Friday, 30 April 2021

Problems With The System Network Of Ideational Meanings In Images

 Martin & Rose (2007: 325):

A very general outline of options for ideational meanings in images is given in Figure 9.10.

Blogger Comments:

As previously demonstrated, these systems model textual meaning, not ideational meaning. On the one hand, it is the textual metafunction that focuses on phenomena, and on the other hand, it is the textual metafunction at the level of context, mode, that is distinguishes the channel of 'construal'. That is, the authors' network is theoretically inconsistent in terms of both metafunction and plane of symbolic abstraction.

With regard to the wiring of the network, the claim is that entity-focused images either classify entities (e.g. 'boy') or present them as composed of parts (eg. 'head', 'fist' etc.), but not both.

With regard to the argument on which the network is based, as previously demonstrated, Martin & Rose have not provided an instance of a complex activity, and have not provided a consistent theoretical argument for their inclusion of the term 'indexical'.

Tuesday, 27 April 2021

The Authors' Inconsistent Use Of Peirce's 'Iconic', 'Indexical' And 'Symbolic'

Martin & Rose (2007: 325, 333n):
Beyond this is the manner in which they are construed. Photos and realistic drawings can depict entities and activities iconically; there is a direct visual relation between the image and the category it construesIn contrast, images such as flags or diagrams construe their categories symbolically; the viewer must know the symbol to recognise its meaning. 
In between are images that are neither iconic nor symbolic, but indicate categories by one or more criteria; an example is the relation between the crowd, the dignitaries on the stage, and the flag, which indicate the categories of the people, their leaders and the nation by their relative positions — bottom, top and middle. In Peirce’s 1955 terms, this kind of visual construal is indexical. 
⁷ Previous efforts to interpret ideational and interpersonal meanings in visual images have been based on analogies with grammatical categories of process types, mood and modality (e.g. Kress and van Leeuwen 1996, O’Toole 1994, Unsworth 2001) rather than discourse semantics. In keeping with the discourse oriented approach here, and to keep labels manageable, we have used the same terms as for verbal texts wherever possible. For example, where Kress and van Leeuwen use the cryptic terms ‘overt/covert’, we use ‘explicit/implicit’; and where they use polysemous terms ‘concrete/abstract’, we have found the semiotic terms ‘iconic/indexical/symbolic’ less ambiguous.


Blogger Comments:

[1] To be clear, in SFL Theory, "the manner in which they are construed" is modelled as channel, a system within MODE, the textual dimension of the context (culture); see Halliday & Matthiessen (2014: 34). It will be seen in the following post that Martin & Rose misconstrue this as an ideational system at the level of discourse semantics.

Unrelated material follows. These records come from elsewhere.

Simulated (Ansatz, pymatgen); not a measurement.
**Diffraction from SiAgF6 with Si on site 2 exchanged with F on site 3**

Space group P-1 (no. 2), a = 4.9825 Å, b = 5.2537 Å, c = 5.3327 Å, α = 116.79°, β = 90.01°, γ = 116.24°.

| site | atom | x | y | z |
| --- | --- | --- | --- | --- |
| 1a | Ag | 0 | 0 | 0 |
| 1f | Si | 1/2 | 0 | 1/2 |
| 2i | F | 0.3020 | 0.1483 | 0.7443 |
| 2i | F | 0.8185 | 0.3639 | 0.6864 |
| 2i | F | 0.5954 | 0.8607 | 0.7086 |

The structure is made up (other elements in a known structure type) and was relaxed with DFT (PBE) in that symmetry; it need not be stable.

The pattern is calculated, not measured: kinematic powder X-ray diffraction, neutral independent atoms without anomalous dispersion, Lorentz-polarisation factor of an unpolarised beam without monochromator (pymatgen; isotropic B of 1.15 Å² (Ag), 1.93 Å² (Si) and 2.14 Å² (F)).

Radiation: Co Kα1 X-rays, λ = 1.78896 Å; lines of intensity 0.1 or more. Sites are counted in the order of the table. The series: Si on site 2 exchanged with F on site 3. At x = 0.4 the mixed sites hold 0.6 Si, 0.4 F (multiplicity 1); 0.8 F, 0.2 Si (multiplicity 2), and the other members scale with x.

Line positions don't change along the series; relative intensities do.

[2] To put this in terms of SFL Theory, for such images, whose graphic channels might be subcategorised as photographic and pictographic, there is a natural (non-arbitrary) relation between their content and expression.

[3] To put this in terms of SFL Theory, for such images, whose graphic channel might be subcategorised as ideographic, there is a non-natural (conventional) relation between their content and expression.

[4] To put this in terms of SFL Theory, unlike the preceding characterisations of 'iconic' and 'symbolic' images, this characterisation of 'indexical' images is not concerned with a relation between content and expression, but with a relation between levels of symbolic abstraction within the content of the image:


That is, Martin & Rose reconstrue the meanings that are 'iconically' realised in the image as metaphorical symbols of a higher level, more congruent meaning.

To be clear, in order to be theoretically consistent with their characterisation of 'iconic' and 'symbolic' images, the authors need to demonstrate an indexical relation between the content of the image (its meanings) and the expression of the image (its ink patterns).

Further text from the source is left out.